The Eyes Have It
published in Dramatics Magazine, November 2011
When I was a boy, I took boxing lessons. This was at a time when boxing was still a mainstream sport: colleges had boxing teams, and boys in my hometown of Washington, D.C. would hang around Goldie’s Gym and learn how to make the left jab, the right cross, the uppercut, and, when they had more experience, Kid Gavilan’s famous bolo punch.
What I learned from my boxing lessons, however, was not punching so much as seeing. We were taught to train our eyes fiercely upon our opponent, to scan his every muscle and every twitch, and try to figure out the strategies that lay behind every shift of his head and target of his gaze. We were trained to make decisions by the millisecond: to “hit him when he blinks” and throw the right cross at just the moment his left hand started to droop. The most important muscles in boxing, we discovered, were not in the upper arms but the eye sockets.

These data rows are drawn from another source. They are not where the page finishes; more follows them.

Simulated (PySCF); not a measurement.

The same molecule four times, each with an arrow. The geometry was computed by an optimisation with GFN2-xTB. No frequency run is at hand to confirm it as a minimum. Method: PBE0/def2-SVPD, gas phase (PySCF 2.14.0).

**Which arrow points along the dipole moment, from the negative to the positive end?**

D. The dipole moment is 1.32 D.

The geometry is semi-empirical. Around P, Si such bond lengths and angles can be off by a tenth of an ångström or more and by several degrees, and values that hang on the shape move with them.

It’s the same in acting. Like boxing, drama is based in conflict. And while that conflict rarely escalates to actual fisticuffs, it almost always involves characters engaging in actions that seek to force, persuade, or seduce other human beings into doing things they would otherwise not do. Taking these actions, however, initially involves a moment-to-moment examination of the behavior of those persons who have become the target of the character’s interest. And that’s where the eyes become crucial. Whether characters are trying to capture one another’s affections (as with Romeo and Juliet), or defeat one another in an argument (as Cassius with Brutus), or persuade another character to reverse course (as Lady Macbeth does with her husband), the actors playing these roles, if they are to act convincingly, must be seen by the audience as continuously trying to penetrate the mind of the other character, so as to adjust their own efforts and tactics accordingly. When that happens, the actor uses his or her eyes exactly as a boxer does—to hunt out another person’s intentions, defenses, desires, and fears.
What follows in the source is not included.